The LEGO Movie 2: The Second Part, 2019.
Directed by Mike Mitchell.
Featuring the voice talents of Chris Pratt, Elizabeth Banks, Will Arnett, Tiffany Haddish, Stephanie Beatriz, Alison Brie, Nick Offerman, Charlie Day, Margot Robbie, Jason Momoa, Channing Tatum, Jonah Hill, Cobie Smulders, Arturo Castro, Jadon Sand, Brooklynn Prince, Ben Schwartz, Noel Fielding, Ike Barinholtz, Will Forte, Ralph Fiennes, Jimmy O. Yang, Jorma Taccone, Todd Hansen, Maya Rudolph, Will Ferrell, and Bruce Willis.
It’s been five years since everything was awesome and the citizens are facing a huge new threat: LEGO DUPLO invaders from outer space, wrecking everything faster than they can rebuild.

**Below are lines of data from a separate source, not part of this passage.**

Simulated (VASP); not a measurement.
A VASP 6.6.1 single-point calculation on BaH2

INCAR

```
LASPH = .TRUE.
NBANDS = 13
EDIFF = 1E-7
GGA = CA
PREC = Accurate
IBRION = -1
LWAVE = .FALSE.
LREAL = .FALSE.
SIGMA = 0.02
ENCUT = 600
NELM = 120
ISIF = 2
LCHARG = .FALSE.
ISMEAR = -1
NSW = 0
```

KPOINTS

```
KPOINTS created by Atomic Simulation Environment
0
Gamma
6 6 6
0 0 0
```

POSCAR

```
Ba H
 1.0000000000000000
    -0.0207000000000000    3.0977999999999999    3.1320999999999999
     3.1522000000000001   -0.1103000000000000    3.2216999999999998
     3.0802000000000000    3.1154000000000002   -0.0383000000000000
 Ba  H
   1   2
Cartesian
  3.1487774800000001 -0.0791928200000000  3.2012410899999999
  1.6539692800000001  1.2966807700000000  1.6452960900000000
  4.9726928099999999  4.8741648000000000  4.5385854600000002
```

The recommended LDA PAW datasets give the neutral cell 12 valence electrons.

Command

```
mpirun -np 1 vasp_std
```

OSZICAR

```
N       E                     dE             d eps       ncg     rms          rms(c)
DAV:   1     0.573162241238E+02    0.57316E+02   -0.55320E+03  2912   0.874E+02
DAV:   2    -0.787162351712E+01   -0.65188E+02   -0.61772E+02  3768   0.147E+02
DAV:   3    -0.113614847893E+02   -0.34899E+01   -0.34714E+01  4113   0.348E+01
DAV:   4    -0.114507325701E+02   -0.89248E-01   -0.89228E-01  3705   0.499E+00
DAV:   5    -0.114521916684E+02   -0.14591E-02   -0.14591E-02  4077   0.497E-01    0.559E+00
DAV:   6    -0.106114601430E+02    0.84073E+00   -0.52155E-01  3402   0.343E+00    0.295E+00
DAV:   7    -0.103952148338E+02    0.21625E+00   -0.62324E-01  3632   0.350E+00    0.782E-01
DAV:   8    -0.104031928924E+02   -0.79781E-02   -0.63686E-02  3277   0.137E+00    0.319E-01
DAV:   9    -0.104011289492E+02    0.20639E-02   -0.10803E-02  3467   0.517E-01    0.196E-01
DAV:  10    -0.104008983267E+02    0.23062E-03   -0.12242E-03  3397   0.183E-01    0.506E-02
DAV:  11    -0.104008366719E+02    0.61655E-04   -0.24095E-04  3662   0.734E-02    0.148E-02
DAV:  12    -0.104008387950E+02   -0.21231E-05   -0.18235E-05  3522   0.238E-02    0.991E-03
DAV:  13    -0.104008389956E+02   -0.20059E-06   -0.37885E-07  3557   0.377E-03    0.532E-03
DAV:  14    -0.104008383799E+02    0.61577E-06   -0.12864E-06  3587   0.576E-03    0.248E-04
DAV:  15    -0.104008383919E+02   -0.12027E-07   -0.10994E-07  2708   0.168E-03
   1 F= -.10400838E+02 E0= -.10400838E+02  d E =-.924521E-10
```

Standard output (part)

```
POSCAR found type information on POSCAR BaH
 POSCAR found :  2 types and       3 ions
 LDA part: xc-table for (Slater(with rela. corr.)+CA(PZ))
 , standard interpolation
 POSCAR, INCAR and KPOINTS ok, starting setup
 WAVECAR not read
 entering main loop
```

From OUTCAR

In 2014, The LEGO Movie became a surprise hit that was more than just a 2-hour toy commercial, but actually delivered a pretty impressive message on the imagination of children secretly wrapped in a story about family. Its sequel, The LEGO Movie 2: The Second Part, attempts to strike the same level of depth in its story as it examines the challenges of growing up and remaining a kid at heart. Though it is not as nuanced as its predecessor, The LEGO Movie 2 succeeds in its message while delivering an entertaining story with nice character development for Emmett and Lucy as they each struggle in their own ways to survive in a gritty and embittered world.
Picking up right where the first left off, the heroes fight an invasion of DUPLO LEGOs, but numerous fights with these foes have left their city destroyed and turned it into Apocalypseburg, a desert wasteland not far off from something out of Mad Max or Blade Runner 2049. The constant battles have hardened the citizens of the LEGO world, all except for Emmett who remains his chipper and rather clueless self. From there it doesn’t take long for the sequel’s story to kick in as General Sweet Mayhem from the DUPLOs army kidnaps several of the city’s heroes, including Lucy ‘Wildstyle’. It’s obviously enough for Emmett to take matters into his own hands and rescue his friends, forcing him to mature into a tough and hardened warrior.
LEGO Movie 2 moves along at a nice pace as it follows Emmett and Lucy on their separate adventures. As with the first film, there’s a very healthy balance between the story’s movement and amount of comedy in a scene. While Chris Miller and Phil Lord didn’t return to the director’s chair, they did write the screenplay and fans will be happy to know their voices can be fully heard throughout the film. The comedy is witty, clever and fires on all the right notes that rarely miss the beat. Director Mike Mitchell conveys their style well without diluting the story or its messages. As said, its not as nuanced as the first film, but Mitchell knows exactly what to focus on in a given scene and plays with the themes on a meta level for the audience. There is a fair bit for fans to dig into as the story goes on and examines the character’s preconceived notions on the DUPLOs and their own identities.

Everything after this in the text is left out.